Why is getline written so strangely? - c++

I don't understand the design decisions behind the C++ getline function.
Why does it take a stream and a string by reference as arguments, only to return the same stream that was passed in? It seems more intuitive to only take the stream as an argument, then return the string that was read. Returning the same stream lets you chain the call, but would anyone really want to use getline(getline(stream, x), y)?
Additionally, why is the function not in the std namespace like the rest of the standard library?

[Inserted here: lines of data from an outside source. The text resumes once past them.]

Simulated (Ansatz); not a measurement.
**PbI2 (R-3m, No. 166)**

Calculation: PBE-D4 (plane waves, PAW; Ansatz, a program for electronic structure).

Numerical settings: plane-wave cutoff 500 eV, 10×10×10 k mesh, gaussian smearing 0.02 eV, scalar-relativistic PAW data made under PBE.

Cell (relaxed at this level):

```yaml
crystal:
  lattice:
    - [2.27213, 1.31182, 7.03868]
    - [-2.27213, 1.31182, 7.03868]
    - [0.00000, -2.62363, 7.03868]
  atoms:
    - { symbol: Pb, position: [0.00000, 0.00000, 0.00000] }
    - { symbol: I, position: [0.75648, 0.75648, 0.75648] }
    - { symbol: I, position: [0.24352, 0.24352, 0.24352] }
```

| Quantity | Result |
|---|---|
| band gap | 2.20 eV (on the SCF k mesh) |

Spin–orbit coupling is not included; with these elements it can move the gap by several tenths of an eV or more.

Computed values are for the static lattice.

If the function returned a string, there would be no way of indicating that the read failed, as all string values are valid values that could be returned by this (or any other) function. On the other hand, a stream has lots of error indicator flags that can be tested by the code that calls getline. So people can write code like:
while( std::getline( std::cin, somestring )) {
// do stuff with somestring
}
and it is hard to see how you could write similar code if getline returned a string.
why is the function not in the std namespace like the rest of the standard library?
It is in the std namespace - what makes you think otherwise?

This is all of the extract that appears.